## Sunday, May 11, 2008

### P vs NC II: The main theorem, and a (very high level) proof skeleton

After some initial throat-clearing, we're now in a position to state the main result of this paper. To save myself some typing, I'll refer to the model of computation (PRAM without bit operations) as PRAM-wb from now on.

Theorem.
• Min-cost flow on k nodes cannot be solved in the PRAM-wb model deterministically (or randomized) in $\sqrt{k}/b$ (expected) time using $2^{\sqrt{k}/b}$ parallel processors, even if we assume that the costs and capacities are integers with bit length at most $ak$ for some large enough positive constants a, b.
• A similar result holds for max-flow, with the limits on capacities being replaced by $ak^2$
• All lower bounds hold even if we merely desire an additive approximation.
Corollary.
A min-cost-flow or max-flow problem of total input bitlength N cannot be solved in the PRAM-wb model deterministically (or with randomization) in time $N^c$ (expected) using $2^{N^C}$ processors, for some constant c.
Discussion.
Before we dive in, it's useful (or at least it was for me), to take apart the statement of the theorem itself. Firstly, we note that the bounds hold even with randomization, which of course means that the kinds of obstructions that Mulmuley constructs are "frequent". The actual proof goes via the standard Yao-minimax principle, and we'll get to it once we've completed the deterministic lower bound.

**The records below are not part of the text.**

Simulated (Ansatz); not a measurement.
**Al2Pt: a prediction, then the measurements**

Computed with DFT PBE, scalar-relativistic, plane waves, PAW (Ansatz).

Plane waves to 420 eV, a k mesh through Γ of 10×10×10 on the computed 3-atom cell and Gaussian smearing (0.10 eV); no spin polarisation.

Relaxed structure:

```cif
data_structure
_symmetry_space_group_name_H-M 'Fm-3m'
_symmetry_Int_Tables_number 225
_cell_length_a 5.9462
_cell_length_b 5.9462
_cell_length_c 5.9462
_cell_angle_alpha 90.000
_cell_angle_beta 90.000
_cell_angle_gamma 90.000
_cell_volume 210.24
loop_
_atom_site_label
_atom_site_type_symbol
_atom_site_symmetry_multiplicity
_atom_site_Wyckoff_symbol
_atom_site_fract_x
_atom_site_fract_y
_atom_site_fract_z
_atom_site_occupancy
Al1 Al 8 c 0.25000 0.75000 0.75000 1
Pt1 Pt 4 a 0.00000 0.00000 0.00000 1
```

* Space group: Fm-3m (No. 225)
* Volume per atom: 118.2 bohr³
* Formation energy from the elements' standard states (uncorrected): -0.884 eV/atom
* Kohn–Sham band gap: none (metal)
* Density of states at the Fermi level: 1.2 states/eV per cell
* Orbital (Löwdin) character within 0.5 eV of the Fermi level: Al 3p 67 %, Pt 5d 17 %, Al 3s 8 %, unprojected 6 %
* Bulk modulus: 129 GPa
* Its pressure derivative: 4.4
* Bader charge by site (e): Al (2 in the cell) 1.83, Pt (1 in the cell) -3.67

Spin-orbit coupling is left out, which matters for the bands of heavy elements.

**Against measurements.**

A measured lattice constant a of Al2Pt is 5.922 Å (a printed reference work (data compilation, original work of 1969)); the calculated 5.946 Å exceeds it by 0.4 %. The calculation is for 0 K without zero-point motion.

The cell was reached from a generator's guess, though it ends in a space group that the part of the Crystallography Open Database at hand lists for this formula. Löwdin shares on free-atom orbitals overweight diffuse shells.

Another interesting point is that the lower bound holds for additive approximations as well. I haven't read far enough ahead for this to be obvious, but I suspect that it has something to do with the fact that we'll always be dealing with integers, and so intuitively an approximation that can get us "between" integers will collapse to the right answer.

Finally, a note on the bitlengths. One might argue that if the bitlengths were "constant", the problem would be solvable. This is in fact the case, as Mulmuley discusses: it is actually important that the bitlengths are "long enough". If the bitlengths are short (say O(log n)), then we could read off all the bits efficiently using the procedure described in a previous post, at which point we have access to the full power of PRAM. At this point, we can solve max flow via an RNC algorithm for bipartite matching. So to get the strong bound on the number of processors, we need the bitlengths to be long enough.

But we don't want them to be too long. This constraint on the bitlengths feeds directly into the corollary, since we can relate N and k using the upper bound on the bitlength. However, the larger the bitlengths get, the weaker the bound on the running time expressed in terms of N. So it's actually useful that the problem is hard even for inputs with "smaller" bitlengths.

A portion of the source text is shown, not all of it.